# Events in the tail $\sigma$-algebra

I am having a little trouble understanding what exactly is the tail $\sigma$-algebra.

Just so we are all on the same page, my book defined the tail $\sigma$-algebra like this:

Let $X_n$ be a sequence of random variable defined on $(\Omega, \mathcal{A}, P)$. Define $\mathcal{B}_n = \sigma(X_n)$, $\mathcal{C}_n = \sigma(\cup_{p \ge n} \mathcal B_p)$, $\mathcal C_\infty = \cap_{n=1}^\infty \mathcal C_n$. $\mathcal C_\infty$ is called the tail $\sigma$-algebra.

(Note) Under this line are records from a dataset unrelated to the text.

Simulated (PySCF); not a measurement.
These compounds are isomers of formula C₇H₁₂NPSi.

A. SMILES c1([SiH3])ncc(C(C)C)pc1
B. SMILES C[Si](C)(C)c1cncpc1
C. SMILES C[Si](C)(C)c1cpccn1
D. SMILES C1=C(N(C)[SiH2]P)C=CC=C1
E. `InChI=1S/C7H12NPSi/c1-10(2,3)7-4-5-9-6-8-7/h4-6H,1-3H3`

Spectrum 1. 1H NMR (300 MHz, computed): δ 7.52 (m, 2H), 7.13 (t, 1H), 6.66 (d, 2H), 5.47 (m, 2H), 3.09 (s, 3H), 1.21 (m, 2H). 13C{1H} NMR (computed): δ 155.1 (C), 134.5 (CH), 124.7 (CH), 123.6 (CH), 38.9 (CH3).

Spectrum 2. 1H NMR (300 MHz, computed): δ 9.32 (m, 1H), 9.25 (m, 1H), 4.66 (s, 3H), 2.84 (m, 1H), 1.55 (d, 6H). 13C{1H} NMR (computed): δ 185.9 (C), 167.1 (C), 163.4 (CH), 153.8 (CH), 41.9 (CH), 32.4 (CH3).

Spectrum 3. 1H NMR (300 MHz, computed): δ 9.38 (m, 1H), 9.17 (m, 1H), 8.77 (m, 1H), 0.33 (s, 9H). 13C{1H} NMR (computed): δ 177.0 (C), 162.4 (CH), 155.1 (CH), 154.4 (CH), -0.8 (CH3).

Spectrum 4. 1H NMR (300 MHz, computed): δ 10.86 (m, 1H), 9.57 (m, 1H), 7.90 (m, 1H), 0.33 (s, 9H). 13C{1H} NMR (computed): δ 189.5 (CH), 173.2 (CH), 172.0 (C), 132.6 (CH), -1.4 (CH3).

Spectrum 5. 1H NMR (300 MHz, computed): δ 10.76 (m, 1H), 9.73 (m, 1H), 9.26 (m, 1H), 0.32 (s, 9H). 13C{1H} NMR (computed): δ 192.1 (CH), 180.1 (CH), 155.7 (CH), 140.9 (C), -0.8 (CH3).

Suppose now that $X_n$ are independent. I am having trouble understanding why the following are true (we are talking about the consequences of Kolmogorov's Zero-One Law): $$\{ \omega: \lim_{n \to \infty} X_n(\omega) \text{ exists} \} \in \mathcal C_\infty$$ $$\limsup_{n \to \infty} X_n \ \ \liminf_{x \to \infty} X_n \ \ \limsup_{n \to \infty} \frac 1n \sum_{p \le n} X_p \ \ \liminf_{n \to \infty} \frac 1n \sum_{p \le n} X_p \text{ are \mathcal C_\infty measurable}$$

I don't have any intuition about why these are true nor what exactly is a tail $\sigma$-algebra apart from the definition, which does not inspire me that much.

Any help is appreciated!

• Which one of these events depend on $X_1$? – Did Dec 1 '14 at 23:06
• @Did The first event does not, I guess. The others are r.v. which do depend on $X_1$.. Maybe I am misinterpreting what you said. To be honest I'm a little confused (if that wasn't clear already!) Anyhow I'd appreciate a comment about the downvote and the vote to close, so I can improve something :) – Ant Dec 1 '14 at 23:10
• Is $\limsup X_n$ depending on $X_1$? – Did Dec 1 '14 at 23:16
• For example, let $A_k=\{\lim\sum_{n\ge k}X_k\text{ exists}\}$. Then $A_1=A_2=A_k\in\sigma(X_k,X_{k+1},...)$ (because the series converges iff its tail converges). So, $A_1\in\bigcap_{k\ge 1}\sigma(X_k,X_{k+1},...)\equiv \mathcal C_\infty$ – d.k.o. Dec 2 '14 at 6:51
• @d.k.o. I think it is a little clearer now. I would be very grateful if you could make an answer and expand a little over what you just said! :) – Ant Dec 4 '14 at 21:42

The answer follows the idea of what @d.k.o. pointed out. For example, for the statement

$$\{ \omega: \exists \lim_{n \to \infty} X_n(\omega) \} \in C_\infty$$

we can argue as follows:

For each n, $X_{m}$ with $m \ge n$ is measurable for the $\sigma$-field ${C}_n = \sigma(\cup_{p \ge n} B_{p})$. Now we use the following fact:

The set of convergence of a sequence of measurable functions is measurable

Therefore the set of convergence of the sequence ${X_{m}}$ with $m \ge n$ is measurable in $C_{n}$. As this set of convergence does not change with n, it follows it belongs to $C_\infty$.

When you understand this proof the rest is easier. Let's proof that:

$\limsup_{n \to \infty} X_n$ is a measurable function in $C_\infty$.

$[\lim sup_{n \to \infty} X_{n} < c]=[\lim sup_{k \to \infty, k \ge n} X_{n} < c]$ which belongs to $C_{n}$ and the statement follows.